Following the footsteps of Google and anticipating the need of an optimum mobile web experience, Google’s biggest rival, and the successor to MSN search, Bing will introduce its own version of “Mobile Friendly ranking Algorithm” Similar to Google, Bing will provide tools to help websites to test themselves for mobile.
While Google was profound with the date, 21st April, as the rollout of its version of “Mobile Friendly Algorithm,” Bing yet to come out with a date. Being second favourite after Google, Bing is apprehensive about a fixed date, single day rollout and rather insisting on a slower, phase-by-phase rollout. Meanwhile, it wants feedback from major webmasters. Newer features might be test run among them before a wider rollout.
Mobile Friendly Labels
Among other things, Bing was testing “Mobile Friendly Labels” among a fixed set of audience for the last couple of months. The testing went extremely successful and Bing is thinking of broad rollout, soon. Quite similar to Google, here is how Bing “Mobile-friendly” tag looks like:
Not a creative way though quite visible most of the times. With two of the best search engines joining the mobile brigade, the vows in the line of “my website is not working properly on my iPhone” will be gone if the tag is not a clear indication. The idea of promoting mobile compatible websites higher in the search results will push search marketers to adopt the idea. It’s a win-win situation for both: mobile users and webmasters.

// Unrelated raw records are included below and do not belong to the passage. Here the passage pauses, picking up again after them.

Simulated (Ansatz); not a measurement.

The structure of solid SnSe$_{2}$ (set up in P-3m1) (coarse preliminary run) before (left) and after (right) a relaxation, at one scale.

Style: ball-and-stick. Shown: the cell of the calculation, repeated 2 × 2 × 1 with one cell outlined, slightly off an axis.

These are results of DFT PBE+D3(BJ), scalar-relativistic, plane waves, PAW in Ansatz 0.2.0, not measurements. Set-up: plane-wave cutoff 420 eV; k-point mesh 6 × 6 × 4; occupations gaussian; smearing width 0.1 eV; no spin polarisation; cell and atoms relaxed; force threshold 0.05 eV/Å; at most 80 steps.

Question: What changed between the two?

Relevancy is still important
Bing search will still insist on relevancy. A non-mobile friendly website with better relevancy to the search term will still rank higher than a mobile friendly, less relevant website. However, “mobile-friendly” tag will be an important signal for websites equal in relevancy as per Bing. Striking the right balance between user friendliness and relevancy is important.
How to test your website?
Following the pursuit, Bing will also launch a tool to help webmaster analyse webpages. The tool on entering a webpage’s address will scan the page and declare whether it’s mobile-friendly or not. If not, a proper route and guidelines to make it mobile-friendly will be provided in the results.
Bing’s mobile-friendly guidelines
In addition to being clickable, the buttons should be well-spaced and described to offer a comfortable operation with one’s fists without triggering wrong clicks.
A desktop-only website when loaded on a mobile requires frequent pinches, zooms and extended scrolling to navigate. The pinch and zoom desktop sites on mobile devices are not mobile friendly.
Scrolling lengthwise is acceptable to an extent for really large piece of content, however, not left or right scroll. A mobile unfriendly website when loaded on a mobile often requires frequent right, left and up and down scrolls for grabbing desired piece of content.
Flash, for example, is non-compliant mobile content that is not supported by devices post Android ICS and none of the iPhones and iPads. It should be avoided at all cost to be delivered on a mobile device. Website content incompatible with the target device will not gain mobile-friendly tag from Bing.
To receive feedback from webmasters, Bing has a separate site called Binglistens powered by uservoice. The site collects ideas to make Bing better. All the collected ideas are then put on the website, allowing user to vote for them. The ideas gaining maximum votes are added as a feature on Bing. The community is pretty active; currently 697 ideas are up for exploring. Nevertheless, only the ideas attaining maximum votes makes it to Bing.
When it comes to web searches, Google is the king without a doubt. But everybody need an alternative (don’t we?) and currently Bing is the only hindrance between Google and search monopoly. Watching it going shoulder-to-shoulder with Google in every development is a nice thing to see with “mobile friendly ranking algorithm” coming as a big step.
No matter what, together these two—biggest search engines on the planet—are making mobile web much more friendlier to the users. Not to mention, their rivalry and increasing competition, every day, making the web a better place. Without either of them in the race, the web search won’t be this useful as it’s today. The innovations in the form of the algorithm updates, keeping spammers at bay, and, with the mobile specific update, putting all the information at the tap of our screens: the brightness these search engines have brought to our life is far beyond anything we have ever imagined. There are reasons we’re brighter than our grandparents and parents. After all, The knowledge is in our hands now.